Scotland’s tech economy makes ‘significant strides’ but report highlights ongoing rural digital divide
Scotland’s tech economy has made ‘significant strides’ in the last 12 months but a new report has highlighted ongoing issues around the rural digital divide.
The latest Local Digital Index by techUK has revealed the estimated 14,504 companies in Scotland’s tech sector – some 400,000 people – have grown by 2.8 per cent this year.
Their estimated turnover now stands at £221 billion with the top five performing sectors identified as net zero, clean-tech, energy generation, life sciences, research and consulting – physical science and engineering, based on the data explorer platform from Data City.
According to the Index, comprised from a large range of data sources, including Ofcom, the Office for National Statistics and the British Business Bank Equity Tracker, Scotland has made “substantial advancements in several areas of the digital components the Index analyses”.
For Scotland, the economic productivity metric – gross value added (GVA) – showed that it placed sixth out of 12 nations and regions across the UK. The results show that the digital sector GVA per person in London is £9,083 when compared to the West Midlands, £2,055, or Scotland, £1,979, or Wales, £1,348.

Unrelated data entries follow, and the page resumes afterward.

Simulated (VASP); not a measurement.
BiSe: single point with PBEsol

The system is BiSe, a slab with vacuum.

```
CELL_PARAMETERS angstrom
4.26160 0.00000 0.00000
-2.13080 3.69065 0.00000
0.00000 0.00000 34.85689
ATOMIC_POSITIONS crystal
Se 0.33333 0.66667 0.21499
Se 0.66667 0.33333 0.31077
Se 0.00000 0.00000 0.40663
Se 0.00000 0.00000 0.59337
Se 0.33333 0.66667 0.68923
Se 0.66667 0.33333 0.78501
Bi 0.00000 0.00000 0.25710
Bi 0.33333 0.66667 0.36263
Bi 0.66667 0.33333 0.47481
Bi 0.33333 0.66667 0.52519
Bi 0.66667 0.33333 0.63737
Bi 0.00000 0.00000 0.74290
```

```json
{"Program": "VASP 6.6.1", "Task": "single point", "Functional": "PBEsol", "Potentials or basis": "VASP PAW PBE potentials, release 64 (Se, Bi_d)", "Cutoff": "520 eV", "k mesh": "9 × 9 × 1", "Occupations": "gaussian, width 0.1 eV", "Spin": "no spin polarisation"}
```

techUK says that if the bottom six placed nations and regions were to hit the median GVA value for all 12, it would lead to a £4.8 billion uplift in productivity for the sector across the UK as whole.
The annual report looked at six performance areas: digital infrastructure, digital skills, digital adoption, finance and investment, research and innovation and trade.
Scotland’s digital infrastructure has seen “remarkable improvement”, with notable gains in gigabit broadband coverage, the report said, based on Ofcom figures. Eastern Scotland, which includes Edinburgh, has experienced a surge in gigabit broadband availability, increasing from 50.1 per cent of premises to an “impressive” 70.6% per cent. Meanwhile, West Central Scotland, home to Glasgow, has seen its 4G coverage grow from 90.3 per cent to 94.2 per cent. Additionally, the Highlands and Islands have shown progress, with a notable rise in gigabit broadband access from 14.9 per cent to 23.1 per cent of premises.
The report said: “However, there are still challenges in rural areas, such as the Highlands and Islands, which lag in terms of digital infrastructure. Nevertheless, the report emphasises the positive news that every area in Scotland has seen improvements across various digital metrics, which is crucial for fostering a thriving tech ecosystem.”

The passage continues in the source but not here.